Definition of NP-hardness for non-decision problems

Question

As I understand, the term "NP-hardness" is applicable when we also talk about optimization or search problems (i.e. return the satisfying assignment for 3-SAT). How do we formally define NP-hardness for such problems? The standard definition:

The problem is NP-hard when any problem from NP is polynomial-time reducible to this problem

doesn't make much sense, because of how the reduction is defined:

Language $A$ is polynomial-time reducible to $B$ if there exists a poly-time computable function $f$, such that $x \in A$ iff $f(x) \in B$.

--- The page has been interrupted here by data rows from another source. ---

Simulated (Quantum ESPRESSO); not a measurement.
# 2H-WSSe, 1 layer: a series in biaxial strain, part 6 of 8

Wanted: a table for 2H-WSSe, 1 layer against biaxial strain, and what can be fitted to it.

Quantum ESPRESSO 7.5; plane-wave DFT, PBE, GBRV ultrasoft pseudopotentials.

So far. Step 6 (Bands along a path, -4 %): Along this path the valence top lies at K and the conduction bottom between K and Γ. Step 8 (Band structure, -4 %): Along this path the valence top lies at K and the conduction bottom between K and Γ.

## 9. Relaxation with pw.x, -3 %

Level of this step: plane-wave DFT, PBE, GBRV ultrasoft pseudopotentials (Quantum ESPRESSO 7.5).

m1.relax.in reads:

The problem is that $B$ (e.g. our search problem) doesn't define a language (there may be other equivalent definitions, such as $A(x) \in \{true, false\}$, but they'll lead to the same problems).

My friend suggested that we can define a second poly-time computable function $g^{-1}$, which converts an "answer" for $B$ to answer for $A$: $x \in A$ iff $g^{-1}(B(f(x)))$ is $true$, where $B(y)$ is any correct answer for $y$. This makes sense, but I've never seen that.

So, what's the standard definition? For an answer, I would also ask for an appropriate citation (not to Wikipedia or random slides).

Answer 1

There is a slight abuse of notation going on. We say that a function $f$ is NP-hard if $f\in FP$ implies $P=NP$. For example, if $L$ is NP complete and $M_L(x,y)$ is a verifier for $L$, then any function $f$ which maps $x$ to some $y$ such that $M_L(x,y)$ whenever such $y$ exists is of course NP-hard in this sense. We don't usually talk about actual reductions in this context, however the natural way to go about saying $L$ reduces to computing $f$ is to say that there exists a polynomial time oracle machine $M^f$ with access to $f$ that decides $L$.

See also the zoo on the class FNP. The fact that "function NP" problems are defined relative to a specific verifier introduces some difficulty when talking about search to decision reduction.

Answer 2

You will not find a reference for "the standard definition" of NP-hardness. Some authors restrict the notion "NP-hard" to decision problems only, and use the definition of reduction you mention in your question (which is sometimes referred to as a "Karp reduction" or "many-one reduction"). Other authors use the term more loosely, and extend the notion to other types of problem (such as search or optimization problems). You can find a bit of historical background in Donald Knuth's "Postscript about NP-hard problems".

The wikipedia article explicitly discusses this (and gives some references):

A decision problem H is NP-hard when for every problem L in NP, there is a polynomial-time many-one reduction from L to H. [...]

Another definition is to require that there be a polynomial-time reduction from an NP-complete problem G to H. [...] Awkwardly, it does not restrict the class NP-hard to decision problems, and it also includes search problems or optimization problems.

The suggestion of your friend has some similarities with Cook reductions, which are sometimes used as the more loose definition of "NP-hardness". The suggestion of your friend captures well what people usually mean when they talk about an optimization problem being NP-hard.